Tuesday, October 11, 2016

A full time meditation if you please: 10 fingers, 10 toes...

Five ways of Meditation:
Two: Sensing Arms and Legs and Noticing Gravity
Do you want to wake up to the now?
The now is always now and so “meditation” is a bit of a cop out: what about the other 23 hours of the day. If you even meditate an hour a day.

And why sit, eyes closed, or open, and see what happens with an agenda to do nothing, to stay away from texts and internet and talking and cleaning house and driving and talking.
Talking, talking, talking.
Have you noticed what a waste of time this usually is?
If not, start to notice: do you have anything new or useful to say? Does the person talking really care about talking to you? Can they listen?
Can you listen?

And here meditation comes in handy.
What if you practiced really listening to yourself, moment by moment for ten or twenty or thirty or forty minutes?
What would you discover?

Meditation is a chance to slow down the conditions and see who we really are without all the hubbub.

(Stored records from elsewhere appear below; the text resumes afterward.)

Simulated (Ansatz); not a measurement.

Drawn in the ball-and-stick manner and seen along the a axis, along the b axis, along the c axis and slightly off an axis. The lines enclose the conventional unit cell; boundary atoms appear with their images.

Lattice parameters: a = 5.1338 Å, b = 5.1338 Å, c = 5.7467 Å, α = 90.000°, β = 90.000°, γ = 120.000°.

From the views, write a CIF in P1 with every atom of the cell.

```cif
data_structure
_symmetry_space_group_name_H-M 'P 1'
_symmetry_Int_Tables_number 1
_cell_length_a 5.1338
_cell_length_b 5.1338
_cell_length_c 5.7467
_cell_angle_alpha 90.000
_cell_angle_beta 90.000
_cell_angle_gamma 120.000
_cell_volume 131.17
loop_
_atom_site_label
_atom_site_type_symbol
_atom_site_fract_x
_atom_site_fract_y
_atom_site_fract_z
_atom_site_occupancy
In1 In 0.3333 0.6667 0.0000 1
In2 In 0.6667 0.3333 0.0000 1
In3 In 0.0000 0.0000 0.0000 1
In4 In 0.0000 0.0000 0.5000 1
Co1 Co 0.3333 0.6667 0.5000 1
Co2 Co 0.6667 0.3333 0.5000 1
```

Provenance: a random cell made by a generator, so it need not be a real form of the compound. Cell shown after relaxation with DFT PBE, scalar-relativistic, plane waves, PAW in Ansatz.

And this meditation is about having a container for anything you might be feeling or thinking.
It has a strikingly simple premise: we live, on this Earth, in a body. Paying attention to this body, not in a narcissistic way, but in a moment by moment way of sensing what is, this paying attention is to ground ourselves in the stunningly obvious and often forgotten truth.
WE ARE ALIVE RIGHT NOW.

So here’s the meditation. It is about you spending time for ten minutes or more twice a day noticing this subset of the obvious: you are in a body that has a skeleton.
Moving the skeleton is how we stand and walk and hug and eat and cook our meals and build our houses and play tennis and make love and dance.

We move because we are alive. Knowing where the skeleton is, either consciously or unconsciously, is linked to everything we do.
Almost everything.
Even sitting here, or standing, or laying and reading this, your skeleton is arranged, usually without your knowing it, in ways that keep the book where you want it to be.

Now, we’ll meditate on how to be more aware, all day, of this wonderful skeleton of ours.
Specifically: the arms and fingers. And the legs and toes.
Just for a starter, before we even meditate: notice  that something is holding your head up.
Good.
Notice that your have ten fingers, probably, and that each set of fingers is at the end of an arm, an arm that goes from finger tip to the shoulder blade.
Notice that you have ten toes, again usually anyway, and that each set of toes is at the end of a leg that starts at the hip.

You have two arms and ten fingers.
You have two legs and ten toes.

You have a spine that holds up your head.

Your head has two eyes that see the world.
Two ears that hear the world.

You have a nose that breathes in air and a belly that could be the bottom of your breathing as you take air deep into your lungs by expanding your diaphragm out by letting your belly soften and expand.

This is it.
10 fingers
10 toes.
belly
eyes
ears 
nose

That’s the ditty to remind you of where to go in this meditation.

You might want to read this several times before you try, or have someone read it to you.
There is no real correct way.
It’s just filling up with attention on the animal basics of you in the present moment.

Meditation #2:  10 fingers, 10 toes, belly, eyes ears & nose

Sit in a chair or on a bench or at the edge of your bed. 
Have both feet on the ground.
Breathe easily and feel the air coming in your nose.
Breathe a little deeper and feel as if you are breathing into your belly.
Love this.
Smile a little bit if the urge comes.
Smile a little bit if the urge doesn’t come.
Start to sense the toes of your right foot. Grove on that, and then easily add on the rest of your right leg, moving slowly up, through the ankle and the lower leg and the knee and the thigh, till you “fill in” the whole leg with sensing and awareness from five toe tips to the hip.
Hang out their for awhile, just with the right leg. (“Just!” Notice how big a chunk of your real estate that even one leg is.)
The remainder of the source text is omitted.